UNITED NATIONS: The world’s population is getting older and growing at a slower pace but is still expected to increase from 7.7 billion currently to 9.7 billion in 2050, the United Nations said Monday.
The UN Department of Economic and Social Affairs’ Population Division said in a new report that world population could reach its peak of nearly 11 billion around the end of the century.
But Population Division Director John Wilmoth cautioned that because 2100 is many decades away this outcome “is not certain, and in the end the peak could come earlier or later, at a lower or higher level of total population.”
The new population projections indicate that nine countries will be responsible for more than half the projected population growth between now and 2050. In descending order of the expected increase, they are: India, Nigeria, Pakistan, Congo, Ethiopia, Tanzania, Indonesia, Egypt and the United States.
In sub-Saharan Africa, population is projected to nearly double by 2050, the report said.
Undersecretary-General for Economic and Social Affairs Lu Zhenmin said in a statement: “Many of the fastest growing populations are in the poorest countries, where population growth brings additional challenges in the effort to eradicate poverty,” promote gender equality and improve health care and education.
The report confirmed that the world’s population is growing older due to increasing life expectancy and falling fertility levels.
The global fertility rate fell from 3.2 births per woman in 1990 to 2.5 births in 2019 and is projected to decline further to 2.2 births by 2050.
A fertility rate of 2.1 births per woman is need to ensure population replacement and avoid declines, according to the report.
In 2019, the fertility rate in sub-Saharan Africa was the highest at 4.6 births per woman, with Pacific islands, northern Africa, and western, central and southern Asia above the replacement level, said the report.
But since 2010, it said 27 countries or areas have lost one percent or more of their population.
“Between 2019 and 2050 populations are projected to decrease by one percent or more in 55 countries or areas, of which 26 may see a reduction of at least 10 percent,” the UN said. “In China, for example, the population is projected to decrease by 31.4 million, or around 2.2 percent, between 2019 and 2050.”

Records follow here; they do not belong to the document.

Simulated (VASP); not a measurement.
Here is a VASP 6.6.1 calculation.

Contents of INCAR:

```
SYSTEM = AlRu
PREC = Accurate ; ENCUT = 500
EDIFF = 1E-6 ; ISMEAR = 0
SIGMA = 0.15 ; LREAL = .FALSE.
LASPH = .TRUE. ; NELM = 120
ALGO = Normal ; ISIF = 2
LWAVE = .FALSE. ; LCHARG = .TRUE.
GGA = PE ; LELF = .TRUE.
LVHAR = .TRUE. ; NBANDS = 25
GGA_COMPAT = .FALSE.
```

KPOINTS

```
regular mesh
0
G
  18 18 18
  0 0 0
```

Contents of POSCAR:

Wilmoth, the head of the Population Division, told a news conference launching the report that the population growth rate is slowing down as the fertility level gradually decreases. That decrease usually follows a reduction in the mortality level that initially instigated growth, he said.
Wilmoth stressed that multiple factors lead to lower fertility including increasing education and employment, especially for women, and more jobs in urban than rural areas, which motivate people away from costly large families to smaller families.
But to achieve this, he said, people also need access to modern methods of contraception.
According to the “World Population Prospects 2019: Highlights” report, migration is also a major component of population growth or loss in some countries.
Between 2010 and 2020, it said 14 countries or areas will see a net inflow of more than one million migrants while 10 countries will experience a similar loss.
For example, some of the largest outflows of people — including from Bangladesh, Mepal and the Philippines — are driven by the demand for migrant workers, the report said. But some migrants are driven from their home countries by violence, insecurity and conflict, including from Myanmar, Syria and Venezuela.
The UN said countries experiencing a net inflow of migrants over the decade include Belarus, Estonia, Germany, Hungary, Italy, Japan, Russia, Serbia and Ukraine.